We had planned all along to do some inland travel during our winter stay in Barcelona, and Italy was at the top of our list!  Airfares are ridiculously low right now for inter-Euro travel, so we took advantage of a great fare and decided to spend a week in Rome.  We had heard how crazy-packed Rome is in the summer, Alan's Mother told us how they couldn't even see the Trevi Fountain last summer because of the crowds.  We figured January should be fairly quiet, and it was, in fact it couldn't have been more perfect.  All the sites were easy to access, the restaurants weren't jammed and the weather was incredible, a little cold, but with almost blinding sunshine.  We lucked out, we hear it can be pretty rainy in the winter.

  

Rome was beautiful, much more so than I expected; charming and fashionable.  The Romans were dressed to perfection, giving me the urge to shop!  To buy a whole new wardrobe and be as beautifully put together as they are.  As hard as I tried not to, we just stood out as American tourists, maybe it was the comfortable Nike athletic shoes, guide book, and back-pack? 
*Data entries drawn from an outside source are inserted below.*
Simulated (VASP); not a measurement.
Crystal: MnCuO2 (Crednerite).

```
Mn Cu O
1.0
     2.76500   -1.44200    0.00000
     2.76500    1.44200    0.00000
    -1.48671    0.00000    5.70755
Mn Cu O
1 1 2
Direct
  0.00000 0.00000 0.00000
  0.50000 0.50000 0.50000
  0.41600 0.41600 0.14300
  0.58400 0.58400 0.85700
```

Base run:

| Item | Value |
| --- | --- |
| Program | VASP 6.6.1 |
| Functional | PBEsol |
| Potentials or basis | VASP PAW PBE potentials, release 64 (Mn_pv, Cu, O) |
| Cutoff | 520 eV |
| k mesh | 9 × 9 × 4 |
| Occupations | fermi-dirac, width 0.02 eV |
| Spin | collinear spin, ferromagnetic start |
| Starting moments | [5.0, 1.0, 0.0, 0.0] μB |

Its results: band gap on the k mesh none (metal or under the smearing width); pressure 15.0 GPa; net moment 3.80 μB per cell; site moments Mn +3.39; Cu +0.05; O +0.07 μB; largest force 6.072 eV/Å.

We stayed in a centrally located hotel on Via Nazionale, within walking distance of the Roman Forum, Colliseum, Shops galore, National Museum of Rome and the Borghese Park & Museum, Trevi Fountain and Spanish Steps.  We carried a pedometer on our city walks and found we were averaging 5 miles a day.  It sounds a lot and it felt a lot and occasionally we had to be rescued by taxi in the evening.  But we would need the exercise - as you will read below Joan had proscribed a rigorous exploration of Rome's restaurants and calories had to be burned!  

  

Everywhere in Rome there is beautiful architecture with gorgeous details and mouldings, and everything is old, I mean really old, the city itself dates back to 750 BC!  There are ancient Roman antiquities sandwiched between larger buildings all over Rome, and every block or turn in the road is another ruin of a temple, or part of the old wall, or a toppled column by the side of the road.  Then there are the fountains, statues and monuments!  The Romans themselves, were warm, welcoming and friendly.  And last but not least there was the food!  and the gelato!  and the cappuccinos!  Next to Paris, it's my most favorite city ever. 

Bernini        

It is also not an easy city to see in just a few days, there is so much to see that it can very easily be overwhelming, you really need a game plan for each day.  It pays to do some research ahead of time and I'm really glad I did.  We had five full days within the city walls, which was just enough time to hit all the major sites in the city without getting exhausted.  We are planning to visit sites outside Rome later this year by boat.  This will include Ostia Antica, a town that for 600 years was Rome's main port and which contains well preserved buildings including an 1,800 year old apartment complex and Pompeii and the Amalfi Coast further south.  

  
  

My absolute favorite was The Galleria Borghese, (mine too, this was my one required tourist stop in Rome!) we both were stunned by the unbelievable beauty of the Bernini statues. 

  

I really don't think I've ever seen any sculpture more beautiful than these.  What a genius Bernini was!  My heart raced, I wanted to cry,  I felt weak in the knees, he had taken a huge block of hard, cold marble and turned it into soft, pliable, warm, living flesh!  My favorites were Apollo and Daphne,and Pluto and Proserpina, in which Pluto is abducting Proserpina and stealing her away to his home in Hades.  The emotion and fear on her face is moving, there are even tears streaming down her cheeks, the soft flesh of her thigh squeezes between the fingers of Pluto's strong hand.  I know I sound like a Harlequin Romance novel, but I'm not kidding!  The Apollo and Daphne is equally as moving, and to think Bernini was only 24 when he sculpted it!!!  There were many more Berninis, and a special temporary exhibition of Canovas, also paintings by Caravaggio, Botticelli, Raphael, and Ruebens just to name a few, were included in this extraordinary collection.  I highly recommend visiting this gallery if you go to Rome  You'll need to make a reservation ahead of time but all the information is on the Borghese website. 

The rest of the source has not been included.